[lbo-talk] NPR - leaning right

Doug Henwood dhenwood at panix.com
Wed May 26 09:29:07 PDT 2004


<http://www.fair.org/extra/0405/npr-study.html>

Extra!, June 2004

How Public is Public Radio?

A study of NPR's guest list

By Steve Rendall & Daniel Butterworth

When National Public Radio was launched in 1971, it promised to be an alternative to commercial media that would "promote personal growth rather than corporate gain" and "speak with many voices, many dialects."

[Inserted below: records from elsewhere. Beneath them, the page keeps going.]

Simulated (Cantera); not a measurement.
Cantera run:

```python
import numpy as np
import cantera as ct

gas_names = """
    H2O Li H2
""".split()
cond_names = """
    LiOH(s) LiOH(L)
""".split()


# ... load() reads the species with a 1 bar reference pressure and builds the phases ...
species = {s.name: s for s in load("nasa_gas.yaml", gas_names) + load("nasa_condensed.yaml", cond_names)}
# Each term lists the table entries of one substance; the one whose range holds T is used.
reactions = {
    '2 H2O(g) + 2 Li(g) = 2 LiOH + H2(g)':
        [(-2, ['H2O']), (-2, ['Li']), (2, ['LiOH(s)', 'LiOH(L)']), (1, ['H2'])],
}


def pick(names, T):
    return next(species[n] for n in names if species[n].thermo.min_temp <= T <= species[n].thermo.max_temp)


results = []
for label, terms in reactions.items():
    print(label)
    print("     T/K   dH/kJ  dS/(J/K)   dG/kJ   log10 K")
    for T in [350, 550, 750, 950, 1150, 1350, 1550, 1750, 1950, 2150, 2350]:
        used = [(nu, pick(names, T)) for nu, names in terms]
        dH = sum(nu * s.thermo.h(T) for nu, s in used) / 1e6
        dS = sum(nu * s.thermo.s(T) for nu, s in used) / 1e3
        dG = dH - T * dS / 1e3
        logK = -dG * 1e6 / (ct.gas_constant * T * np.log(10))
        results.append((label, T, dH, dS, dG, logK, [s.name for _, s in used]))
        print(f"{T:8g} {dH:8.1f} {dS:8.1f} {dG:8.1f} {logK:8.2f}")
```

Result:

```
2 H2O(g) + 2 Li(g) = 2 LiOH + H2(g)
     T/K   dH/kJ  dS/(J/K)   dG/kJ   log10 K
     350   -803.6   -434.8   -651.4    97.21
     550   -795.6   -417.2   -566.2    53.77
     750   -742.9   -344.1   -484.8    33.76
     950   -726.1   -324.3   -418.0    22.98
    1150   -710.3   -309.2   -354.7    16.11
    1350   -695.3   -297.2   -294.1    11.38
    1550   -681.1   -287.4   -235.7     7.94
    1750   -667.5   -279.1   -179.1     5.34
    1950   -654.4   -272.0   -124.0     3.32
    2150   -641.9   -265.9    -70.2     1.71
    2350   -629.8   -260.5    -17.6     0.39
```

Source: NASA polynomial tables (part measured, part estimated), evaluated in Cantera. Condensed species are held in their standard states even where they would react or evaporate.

In 1993, when FAIR published a study of NPR's guestlist that challenged the network's alternative credentials (Extra!, 5/93), incoming NPR president Delano Lewis was still boasting about being a place where the unheard get heard (The Humanist, 9/93): "Our job is to be a public radio station. So therefore the alternative points of view, the various viewpoints, should be aired."

Today, current NPR president Kevin Klose insists that diversity and inclusivity are among NPR's top priorities (Syracuse Post-Standard, 7/31/02): "All of us believe our goal is to serve the entire democracy, the entire country."

NPR, which now reaches 22 million listeners weekly on 750 affiliated stations, does frequently provide more than the nine-second-soundbite culture of mainstream news broadcasts. But is the public really heard on public radio? And is NPR truly an alternative to its commercial competition? A new FAIR study of NPR's guestlist shows the radio service relies on the same elite and influential sources that dominate mainstream commercial news, and falls short of reflecting the diversity of the American public.

FAIR's study recorded every on-air source quoted in June 2003 on four National Public Radio news shows: All Things Considered, Morning Edition, Weekend Edition Saturday and Week-end Edition Sunday. Each source was classified by occupation, gender, nationality and partisan affiliation. Altogether, the study counted 2,334 quoted sources, featured in 804 stories.

In addition to studying NPR's general news sources, FAIR looked at the think tanks NPR relies on most frequently, and at its list of regular commentators. To ensure a substantial sample of these subsets, we looked at four months (5-8/03) of think tank sources and commentators on the same four shows.